And some problems about the rocks and minerals themselves also remain to be resolved. For example, at what specific temperatures and pressures are the various pre-cursors transformed? Obviously, the answer to that question will enable quantification of the temperatures, pressures and depths of burial required for regional metamorphism within the creationist framework. Also, how do porphyroblasts develop in the many cases where diffusion has been restricted? Are they

  1. products of transformation of large particles, for example, impure chamosite ooliths and particles in the case of garnet,
  2. products of transformation of concretions and related products developed by post-sedimentation and diagenetic processes, a derivation that would account for many ‘spotty’ porphyroblasts, and porphyroblasts that straddle bedding planes, or
  3. products of later inhibition-dependent and orientation-dependent coarsening?116

These processes would readily account for porphyroblasts of a given mineral in a matrix of its own kind, for example, quartz porphyroblasts in quartz-rich metapelites, and for porphyroblasts that straddle bedding planes. These mechanisms would also account for porphyroblasts related to, or developed after, tectonic deformation.
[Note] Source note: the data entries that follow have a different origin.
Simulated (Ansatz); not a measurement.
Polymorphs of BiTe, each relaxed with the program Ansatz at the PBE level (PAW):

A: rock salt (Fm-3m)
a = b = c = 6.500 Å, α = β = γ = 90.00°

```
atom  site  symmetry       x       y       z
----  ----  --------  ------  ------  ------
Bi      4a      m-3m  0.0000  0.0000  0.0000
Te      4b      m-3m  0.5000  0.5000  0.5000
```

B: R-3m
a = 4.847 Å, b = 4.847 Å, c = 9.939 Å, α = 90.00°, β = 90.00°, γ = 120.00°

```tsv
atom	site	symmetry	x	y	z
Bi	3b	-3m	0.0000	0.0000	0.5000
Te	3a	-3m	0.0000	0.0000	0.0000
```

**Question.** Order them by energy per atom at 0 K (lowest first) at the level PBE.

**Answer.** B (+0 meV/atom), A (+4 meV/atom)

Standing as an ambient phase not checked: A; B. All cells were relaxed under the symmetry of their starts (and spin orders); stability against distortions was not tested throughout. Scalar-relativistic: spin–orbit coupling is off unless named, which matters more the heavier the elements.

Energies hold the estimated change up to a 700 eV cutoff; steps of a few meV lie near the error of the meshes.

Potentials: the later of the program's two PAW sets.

Another group of problems lies in relationships between metamorphic minerals and phases of deformation. It seems likely that some interpretations of metamorphic microstructures may require revision, although there has been some recent vigorous discussion on some aspects of this issue.117-124 However, it remains to be seen whether or not apparent sequences of development of metamorphic minerals may be attributed, more simply, to differences in their deformational behaviour and in their variable propensity to anneal and to undergo secondary grain growth in the metallurgical sense. Thus there is still a lot of work for creationists to do in dealing with many of the mineralogical and textural issues in metamorphic petrology from the short time-scale perspective, including conventional experimental studies on mineral stabilities and reactions. Only then will we have developed a comprehensive explanation of regional metamorphism within the creationist framework for earth history.

Conclusions

A careful search of the metamorphic petrology literature reveals that in recent years doubts have been expressed regarding the basic assumptions of the ‘classical’ or conventional explanation for regional metamorphism. Precise microscope and electron microprobe studies now indicate that there are severe limits on the distances involved in metamorphic diffusion, which in turn imposes severe constraints on both the extent of supposed mineral reactions and the opportunity for equilibration of mineral assemblages. Even where different minerals are found side-by-side, that conventional wisdom would expect to have reacted, no evidence of such mineral reactions can be found. Furthermore, the preservation of very fine scale zoning patterns within single crystals indicates that, even at the supposed highest grades of metamorphism, equilibrium has not been attained even within single crystals. One is thus forced to conclude that the chemical components of a metamorphic grain now occupying a given small domain are derived directly from those chemical components occupying that domain immediately prior to the onset of metamorphism - in other words, the metamorphic mineral must represent the in situ growth and/or transformation of a pre-metamorphic material of similar overall composition.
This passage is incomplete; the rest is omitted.